Over the last half dozen sections of this chapter we have analyzed the constituents—the hits, slides, and rings—of events and language. Hits, slides, and rings may be the fundamental building blocks for human speech, but that alone doesn’t make speech sound natural. Just as natural contours can be combined in unnatural ways for vision, natural sound atoms can be combined unnaturally for audition. Language will not effectively harness our auditory system if speech combines plosives, fricatives, and sonorants in unnatural ways, like “yowoweelor” or “ptskf.” To find out whether speech sounds like nature, we need to understand how nature’s phonemes combine, and then see if language combines in the same way. For the rest of this chapter, we will look at successively larger combinations of sounds. But we turn first to the simplest combination.
Nature’s Syllables
My friend’s boy made a video of himself solving a Rubik’s Cube blindfolded, and then posted it on the Web. As I watched him put the blindfold on, pick up the cube, and begin twisting, I noticed something strange about the sound, but I couldn’t put my finger on what was unusual. Later, when I commented to my friend how his bright boy must owe it to inheritance, he replied, “Indeed, the apple doesn’t fall far from the tree. He faked it. The movie was in reverse.”

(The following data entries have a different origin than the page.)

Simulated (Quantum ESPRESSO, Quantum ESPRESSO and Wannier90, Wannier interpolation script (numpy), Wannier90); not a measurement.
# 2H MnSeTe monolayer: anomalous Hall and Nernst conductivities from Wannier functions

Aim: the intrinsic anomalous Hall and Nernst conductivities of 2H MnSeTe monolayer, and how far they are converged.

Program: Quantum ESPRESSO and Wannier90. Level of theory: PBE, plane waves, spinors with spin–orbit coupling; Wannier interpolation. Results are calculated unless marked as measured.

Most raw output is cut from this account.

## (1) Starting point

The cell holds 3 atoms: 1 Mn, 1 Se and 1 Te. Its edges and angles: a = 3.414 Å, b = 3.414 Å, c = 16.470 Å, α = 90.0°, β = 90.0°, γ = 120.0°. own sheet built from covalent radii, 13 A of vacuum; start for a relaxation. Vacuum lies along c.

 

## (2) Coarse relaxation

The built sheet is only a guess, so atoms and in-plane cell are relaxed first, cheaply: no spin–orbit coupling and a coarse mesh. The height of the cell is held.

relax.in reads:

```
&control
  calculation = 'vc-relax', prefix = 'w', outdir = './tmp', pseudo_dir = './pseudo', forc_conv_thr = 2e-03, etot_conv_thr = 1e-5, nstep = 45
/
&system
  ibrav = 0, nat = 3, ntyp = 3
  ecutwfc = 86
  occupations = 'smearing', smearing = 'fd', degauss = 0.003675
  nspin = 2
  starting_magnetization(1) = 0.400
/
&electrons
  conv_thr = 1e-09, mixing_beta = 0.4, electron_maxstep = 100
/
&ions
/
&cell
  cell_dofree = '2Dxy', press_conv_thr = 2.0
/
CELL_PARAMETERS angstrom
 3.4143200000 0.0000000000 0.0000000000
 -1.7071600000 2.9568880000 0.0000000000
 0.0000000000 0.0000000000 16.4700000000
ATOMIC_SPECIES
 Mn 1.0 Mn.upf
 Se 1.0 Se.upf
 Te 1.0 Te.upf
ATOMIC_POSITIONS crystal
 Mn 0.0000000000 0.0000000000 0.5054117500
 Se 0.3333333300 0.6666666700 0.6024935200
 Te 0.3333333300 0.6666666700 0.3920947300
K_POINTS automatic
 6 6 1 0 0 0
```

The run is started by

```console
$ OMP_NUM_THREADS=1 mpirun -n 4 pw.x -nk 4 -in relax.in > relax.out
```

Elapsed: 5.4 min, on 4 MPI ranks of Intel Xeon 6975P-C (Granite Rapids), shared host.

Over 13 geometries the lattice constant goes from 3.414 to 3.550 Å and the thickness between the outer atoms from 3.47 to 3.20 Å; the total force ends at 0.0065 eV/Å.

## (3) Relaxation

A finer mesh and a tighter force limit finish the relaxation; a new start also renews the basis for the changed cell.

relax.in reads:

The world does not sound the same when run backward. What had raised my antennae when watching the Rubik’s Cube video was the unusual sounds that occur when one hears events in reverse. One of the first strange sounds occurred when he picked up the cube at the start of the video. Knowing now that it was shown in reverse, what appeared in the video to be him picking up the cube to begin unscrambling it was actually him setting the cube down after having scrambled it. Setting the cube down caused a hit and a ring, but in reverse what one hears is a ring coming out of nowhere, and ending with a sudden ring-stopping hit (the second voice of a hit, as discussed earlier in the section titled “Two-Hit Wonder”). That just doesn’t happen much in nature. When nature comes to the door, it knocks before ringing, not the other way around. Rings don’t start events. Rings are due to the periodic vibrations of objects, and objects do not typically ring without first being in physical contact with another object. Rings therefore do not typically occur without a hit or slide occurring first.
Hits, slides, and rings may be the principal fundamental building blocks for events, but rings are a different animal than hits and slides. Hits and slides involve objects in motion, physically interacting with other objects. Hits and slides are the backbone of the causal chain in an event. Rings, on the other hand, occur as a result of hits or slides, but don’t themselves cause more events. Rings are free riders, contributing nothing to the causality. Events do not have a ring followed by another ring. That’s impossible (although a single complex, or wiggly, ring is possible, as we discussed in an earlier section). And events never have an interaction (i.e., a hit or a slide) followed directly by another interaction without an intervening ring. Sometimes a ring will be inaudible, and so there will appear to be two interactions without an intervening ring, but physically there’s always an intervening ring, because objects that are involved in a physical interaction always vibrate to some extent. Events also always end with a ring, although whether it is audible is another matter.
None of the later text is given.